Justices turn down rehearing 2nd appeal of convicted child molester
The CNMI Supreme Court has denied a convicted child molester’s petition for rehearing of his second appeal that seeks to reverse his 30-year prison sentence.
The high court justices do not find that Alfredo E. Reyes has sufficiently overcome the demanding standard in granting a rehearing; that is, he has failed to propose how they have “overlooked or misapprehended” a point of law or fact.
Associate Justice John A. Manglona penned the decision and Chief Justice Alexandro C. Castro and Associate Justice Perry B. Inos concurred. The decision was released last Friday.
According to court records, Reyes sexually abused a then-16-year-old girl at Laulau Beach in May 2009, at Coral Ocean Point beach in September 2009, and in the jungle area near Hawaiian Rock Co. in December 2009.
A jury in 2013 found Reyes guilty of three counts of sexual abuse of a minor in the first degree. Superior Court Associate Judge Joseph N. Camacho, who presided over the trial, also found the defendant guilty of three counts of assault and battery.
In 2014, Camacho sentenced him to the maximum 30 years imprisonment. Reyes appealed, asking the Supreme Court to reverse his conviction and sentence.

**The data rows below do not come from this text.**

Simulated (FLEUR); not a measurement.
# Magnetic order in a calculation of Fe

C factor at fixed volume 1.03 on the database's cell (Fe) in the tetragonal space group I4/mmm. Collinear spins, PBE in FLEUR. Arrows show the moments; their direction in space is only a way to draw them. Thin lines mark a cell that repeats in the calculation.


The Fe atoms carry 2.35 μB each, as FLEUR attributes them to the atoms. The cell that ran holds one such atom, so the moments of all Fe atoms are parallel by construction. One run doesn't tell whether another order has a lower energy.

In 2016, the Supreme Court affirmed the conviction, saying there was ample evidence supporting it. But the high court vacated the sentence and remanded the matter to Camacho for resentencing. In 2017, Camacho resentenced Reyes to the same maximum 30-year imprisonment, saying that doing so will prevent Reyes from hurting anyone for the next 30 years. The judge cited Reyes’ serious prior convictions that includes accessory to murder.
Reyes appealed again to the Supreme Court, arguing that Camacho failed to individualize his sentence. The high court affirmed the 30-year sentence.
In their decision, the justices said that Camacho may have procedurally erred by impermissibly using an element of a crime as an aggravating factor but they did not find any plain error because Camacho “relied on a number of other aggravating factors.” The justices said this included Reyes’ criminal history and his manipulation of the victim.
The justices said they concluded that, while Camacho did commit procedural error, it was not such that it affected Reyes’s substantial rights and therefore did not plainly err. The justices said they also found that the sentence to be substantively reasonable.
The justices said Camacho’s reliance on other factors, including the various criminal convictions, temporary restraining orders, and the manipulation used to coerce the victim, were all given consideration.
Reyes then petitioned the high court to rehear his case.
In denying Reyes’ petition, the justices said a petition for rehearing “must state with particularity each point of law or fact that the petitioner believes the court has overlooked or misapprehended and must argue in support of the petition.”
The justices said raising the same issues and argument, and raising new issues not asserted in the original appeal is not permissible unless extraordinary circumstances exist.
Charles P. Reyes Jr. served as court-appointed counsel for Alfredo E. Reyes. Assistant attorney general Robert Charles Lee argued as counsel for the government.